EU security plans threaten freedom, says rights expert

PEOPLE COULD find their liberties severely curtailed if EU plans on harmonising security measures, including the collection and…

PEOPLE COULD find their liberties severely curtailed if EU plans on harmonising security measures, including the collection and storage of personal data, go ahead, according to a leading civil rights expert.

Tony Bunyan, director of human rights organisation Statewatch and author of books on policing and human rights in Europe, was speaking in Dublin at the weekend at a meeting organised by the Irish Council for Civil Liberties.

He pointed out the EU is developing a new five-year strategy for justice, home affairs and security policy for 2009-2014. “The proposals set out by the shadowy ‘Future Group’ include a range of controversial measures including techniques and technologies of surveillance and enhanced co-operation with the United States,” he said. “[These] require unfettered powers to access and gather masses of personal data on the everyday life of everyone so that we can all be safe and secure from perceived ‘threats’. But how are we to be safe from the State itself, from its uses and abuses of the data they hold on us?”

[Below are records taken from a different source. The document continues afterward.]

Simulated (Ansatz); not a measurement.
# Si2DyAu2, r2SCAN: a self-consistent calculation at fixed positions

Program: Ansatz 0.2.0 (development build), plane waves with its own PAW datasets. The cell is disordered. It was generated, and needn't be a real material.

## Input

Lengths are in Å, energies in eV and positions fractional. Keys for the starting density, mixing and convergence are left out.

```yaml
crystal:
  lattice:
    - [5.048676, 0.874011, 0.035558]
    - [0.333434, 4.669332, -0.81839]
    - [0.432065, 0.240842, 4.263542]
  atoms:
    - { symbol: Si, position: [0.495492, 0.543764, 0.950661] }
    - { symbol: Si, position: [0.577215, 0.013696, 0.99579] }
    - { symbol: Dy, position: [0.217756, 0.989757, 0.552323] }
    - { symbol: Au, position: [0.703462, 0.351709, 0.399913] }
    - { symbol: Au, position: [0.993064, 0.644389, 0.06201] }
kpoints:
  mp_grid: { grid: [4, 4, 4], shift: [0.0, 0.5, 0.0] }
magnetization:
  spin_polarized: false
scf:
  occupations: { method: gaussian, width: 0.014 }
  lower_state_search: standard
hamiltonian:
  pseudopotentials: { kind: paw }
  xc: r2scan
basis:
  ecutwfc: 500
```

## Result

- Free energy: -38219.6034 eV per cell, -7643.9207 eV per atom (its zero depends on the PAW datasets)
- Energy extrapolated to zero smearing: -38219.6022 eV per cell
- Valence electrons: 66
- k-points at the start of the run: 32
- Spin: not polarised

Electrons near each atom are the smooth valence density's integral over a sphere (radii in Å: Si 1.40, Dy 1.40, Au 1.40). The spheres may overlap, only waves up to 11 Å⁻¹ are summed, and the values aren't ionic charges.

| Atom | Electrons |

Mr Bunyan warned the EU plans involved harmonising laws at national level, and the removal of “obstacles”, like judicial authorisation to gather, access and transfer data. He cited a statement from the Portuguese council presidency of the EU that the development of technology meant every transaction made by an individual and much of their travel would create a digital record. The statement added this could be used by public security organisations and create huge opportunities for public security efforts.

READ MORE

“Soon we will have one card for everything,” he told The Irish Times. “We will have to supply fingerprints for passports and digital pictures, bank records will be on it, criminal records. It will be possible to add on health and social welfare records, to keep people’s travel history, to have pictures of people attending demonstrations. This will add up to a pretty big picture of your life.

“Then banks or multinational companies can come along and say they want your card to borrow money. When it all comes together you can stop people doing things. For example, the State can say a person can’t travel somewhere, and then their passport won’t work. We are approaching that futuristic scenario, when the State can put blocks on you.”

He agreed those seeking extended data-collection powers said those with nothing to hide had nothing to fear. “If they can hold all that information on us, why can’t we know who can access it, and for what purpose? They won’t give that information.”